Maryland native Frances Tiafoe hits a backhand during the U.S. Open quarterfinals. Tiafoe, who trained at the Junior Tennis Champions Center in College Park, became the first Black man to reach the U.S. Open semifinals since Arthur Ashe in 1972. Photo by All-Pro Reels/Wikimedia Commons.

Amari O’Brien has been playing tennis since she was 6 years old, but as a teenager she sought a place where she could raise her skills to the next level.

She journeyed from her hometown of Kalamazoo, Michigan to College Park, Maryland to practice for two weeks in 2019 at the Junior Tennis Champions Center (JTCC), which offers full-time training programs and schooling for youth and adults.

Then, O’Brien earned a scholarship and moved to Maryland last year to attend the club full time. The 16-year-old said the club’s small size and supportive environment made the opportunity too enticing to turn down.

“More attention could be paid toward me,” O’Brien said. “I would choose this place over any other one just because of the environment. It’s always really positive. There’s always someone here to help you with any problem that you have. They’re supportive of our journey.”

The JTCC provides online schooling for its full-time members. While there is no boarding or housing for members or staff, the club maintains a tight-knit family atmosphere.

“It’s a very supportive environment,” said Nikola Galov, a 15-year-old in 10th grade. “The staff is always there to help you. I trust them because I know it’s for the benefit of me. They’ll do whatever they can to help me, whether it’s about school or tennis.”

The JTCC also boasts several notable alumni, including rising star Frances Tiafoe. The Maryland native made a historic run to the U.S. Open semifinals earlier this year, becoming the first American man to do so since 2006 and the first Black man to reach that milestone since 1972.

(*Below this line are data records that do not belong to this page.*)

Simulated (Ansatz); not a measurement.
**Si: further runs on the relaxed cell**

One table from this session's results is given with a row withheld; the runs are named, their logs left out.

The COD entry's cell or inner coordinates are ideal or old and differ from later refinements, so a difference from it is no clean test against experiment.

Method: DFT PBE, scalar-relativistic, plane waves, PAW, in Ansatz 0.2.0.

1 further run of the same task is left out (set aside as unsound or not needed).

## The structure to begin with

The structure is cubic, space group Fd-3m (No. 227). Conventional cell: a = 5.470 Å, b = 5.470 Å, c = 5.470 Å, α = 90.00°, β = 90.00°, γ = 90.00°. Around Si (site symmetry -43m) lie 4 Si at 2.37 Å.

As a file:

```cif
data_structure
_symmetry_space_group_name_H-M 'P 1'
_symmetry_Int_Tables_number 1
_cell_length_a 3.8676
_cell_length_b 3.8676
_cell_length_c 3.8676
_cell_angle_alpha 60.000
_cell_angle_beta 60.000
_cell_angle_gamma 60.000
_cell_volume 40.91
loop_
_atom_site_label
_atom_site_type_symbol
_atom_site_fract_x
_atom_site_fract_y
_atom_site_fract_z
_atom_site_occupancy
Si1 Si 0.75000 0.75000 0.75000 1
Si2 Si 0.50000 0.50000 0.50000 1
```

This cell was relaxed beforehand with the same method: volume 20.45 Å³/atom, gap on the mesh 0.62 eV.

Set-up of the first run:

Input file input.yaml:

In a recent interview with the Washington Post, Tiafoe said training in Prince George’s County, an area unknown to many outside of the Maryland-D.C. bubble, only strengthened his ambition.

“I think a lot of people overlook this area,” Tiafoe told the Washington Post. “A lot of people [here] feel like they have something to prove.”

But at the JTCC, it’s a point of emphasis among the coaching staff to allow members to simply play tennis without the pressure of becoming great enough to go pro.

“If you want to learn tennis, there’s definitely a program for you at JTCC,” said John Niswander, a marketing and events associate at the club. “It’s all relative to what you’re trying to get out of the program in terms of your level and your skill.”

The majority of 1,000 members of the Junior Tennis Champions Center in College Park are children ages 4-12. Photo courtesy of Junior Tennis Champions Center.

The tennis club offers training programs for adults and children starting at age 4, as well as adaptability training for people who use wheelchairs and free lessons for veterans. It has around 1,000 members, the majority of which are children ages 4-12.

The JTCC employs experienced coaches and offers a plethora of spaces for young athletes to complete their training, featuring 32 courts in total – including indoor courts, outdoor courts, hard courts, and clay courts.

The club not only supports its members on the court but in their academic lives as well, with tutoring and afterschool programs.

The JTCC also emphasizes community outreach, offering free tennis lessons at 14 schools in Montgomery County, Prince George’s County, and Washington, D.C. And members must fulfill volunteer hours, presenting the chance for young athletes to give back to the local community.

Members also get to travel and compete in top junior tournaments around the country, such as the Orange Bowl International Tennis Championships in Florida.

“A lot of players and coaches stay at JTCC because we have like a whole big family,” said Terence Tche, a coach for the club.

For the young athletes who currently attend the JTCC, training at the same club with the same coaches who helped train Tiafoe serves as extra motivation to follow in his footsteps.

“It gives me a lot of inspiration because I’m going down the same path he is,” Galov said. “I’m going through the same coaches he is. To see that he went so far in his career and made it to the semifinals of the U.S. Open. That just gives me so much inspiration and motivation. I know I can do that as well. I just have to trust the process.”

O’Brien said training with the same coach as Tiafoe strengthens her ambition to be a similar role model for female players.

“It’s super cool to know that his former coach is coaching me,” O’Brien said. “It gives me belief that I can do the same thing on the women’s side.”